Frederick Beuchner wrote, “Here is the world. Beautiful and terrible things will happen. Don’t be afraid.” This could be the motto for the heroine of Marly Youmans’s new novel, which follows the story of Charis, a young woman whose life is riddled with unimaginable loss and undeniable beauty. Set in Puritan New England, it’s a tale that will interest not just history buffs but anyone who knows the world to be a beautiful, terrible place stitched through with grace.

This is a book that does not shy away from theodicy, the reconciling of our understanding of God’s goodness with the fact of evil, suffering, and chaos. In our skeptical modern world, narratives wrestling with this theme usually exist between the poles of belief and agnosticism; not so with Charis. As she seeks to make sense of her world, her first impulse is not to wonder if God exists but to look for signs of God and to wonder how God regards this world so full of peril. In a manner reminiscent of Julian of Norwich’s Revelations of Divine Love, Charis circles around and around the problem of evil, seeking not to resolve but to confront it. With her, the reader meets horror and goodness in equal measure: massacres, witch-hunts, suicide, and freak accidents alongside the generosity of strangers, the mystery of alchemy, the comfort of scripture, the arresting beauty of nature, and the miracle of birth.

This reflects the era in which the story takes place, when people simply assumed that spiritual forces both benevolent and malevolent animated the cosmos. The most successful aspect of the book is its ability to conjure this premodern and enchanted way of encountering the world, where babies born on the Sabbath are cursed and moose are near-mythic creatures. Reading historical fiction can sometimes feel like a one-sided game of Trivial Pursuit, in which the author inflicts upon you every fact he or she ever learned about the time period. Not so with this book. Charis’ world is one in which I thoroughly believed, full of people I couldn’t help but care about. The archaic language felt natural, and its premodern mindset, full of assumptions alien to the modern experience, was revitalizing to inhabit.
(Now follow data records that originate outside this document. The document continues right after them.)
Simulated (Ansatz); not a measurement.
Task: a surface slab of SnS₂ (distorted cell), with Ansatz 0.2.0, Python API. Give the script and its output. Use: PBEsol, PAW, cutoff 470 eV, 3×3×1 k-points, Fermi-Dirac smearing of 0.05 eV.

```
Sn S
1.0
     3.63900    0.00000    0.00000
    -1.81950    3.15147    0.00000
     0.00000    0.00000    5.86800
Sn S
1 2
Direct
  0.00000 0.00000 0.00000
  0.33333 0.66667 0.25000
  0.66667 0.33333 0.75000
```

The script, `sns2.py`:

Though masterfully researched and written with elegance and sensitivity, the narrative elements of the book fall short. Many exciting things happen, but they lack a sense of congruity, tension, or completion. At least that was the book’s impression on me; I was never quite sure why I ought to keep reading, or what I was waiting for. Perhaps this narrative ambiguity is a feature of the novel, emblematic of Charis’ own faltering attempts to make sense of the beauty and pain she has experienced. Perhaps we are not meant to be able to stitch the meaning of experiences together like one of Goody Holt’s fine frocks, but must trust the true alchemical magic to which the heroine’s name attests – a grace capable of transfiguring pain into beauty.